First off, being completely analytical about it, that fact that you know 2 out of 50 are defective (in a single lot) means nothing. The next lot could have 20 defective or none defective. Statistics are only really useful with big numbers. If fifty are sampled every hour for ten years and the average defective is 2, that is significant. I think that's what the question means but it doesn't say that. I'm not picking on you or the question, by the way, just showing you the level of detail you sometimes have to think with.

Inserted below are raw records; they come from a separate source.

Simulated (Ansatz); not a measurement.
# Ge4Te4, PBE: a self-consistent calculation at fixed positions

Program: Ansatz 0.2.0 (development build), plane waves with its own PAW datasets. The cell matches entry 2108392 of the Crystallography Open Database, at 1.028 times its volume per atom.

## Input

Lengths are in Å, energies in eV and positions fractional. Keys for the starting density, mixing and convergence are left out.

Assuming the question meant that 2 in 50 (on average) are defective. That means there's a 4% chance of one being defective. The question asks for the chance of at least one being defective, meaning you've got to work out the chance of one defective, two defective, three, etc. and add it all up. Or you take a short cut (which is what maths is all about). You work out the chance of none defective, knowing that the only two scenarios are none defective or at least one defective (these two chances must add up to one). Working out zero defective is easy. Chance of it being defective is 0.04 so chance of it being fine is 0.96. Chance of ten on the bounce being fine is 0.96 to the power of 10 which is 0.665. Therefore the chance of one or more being defective is 0.335 (pretty high, you notice... considering it's only a 4% defect rate). So the answer to question a is 0.335
Question b is a bit easier. What you are looking for is something called the "expectation". For instance, a coin toss is 50/50. From 10 coin tosses, how many heads do you "expect". Answer = 0.5 * 10 = 5. For our question, the probability is 0.04 and the sample size is the same (ten). Our expectation then = 0.04 * 10 = 0.4. So in every sample of ten, the average number of failures is 0.4. Or, to multiply both figures by 2.5, you expect 1 failure every 25 samples. Which fits with our initial question, which says 2 in 50.
That's great! But, as i know it could be done by using poisson distribution. Do u know how to solve this by poisson? Thanks for the time and efford :) Much Appreciated!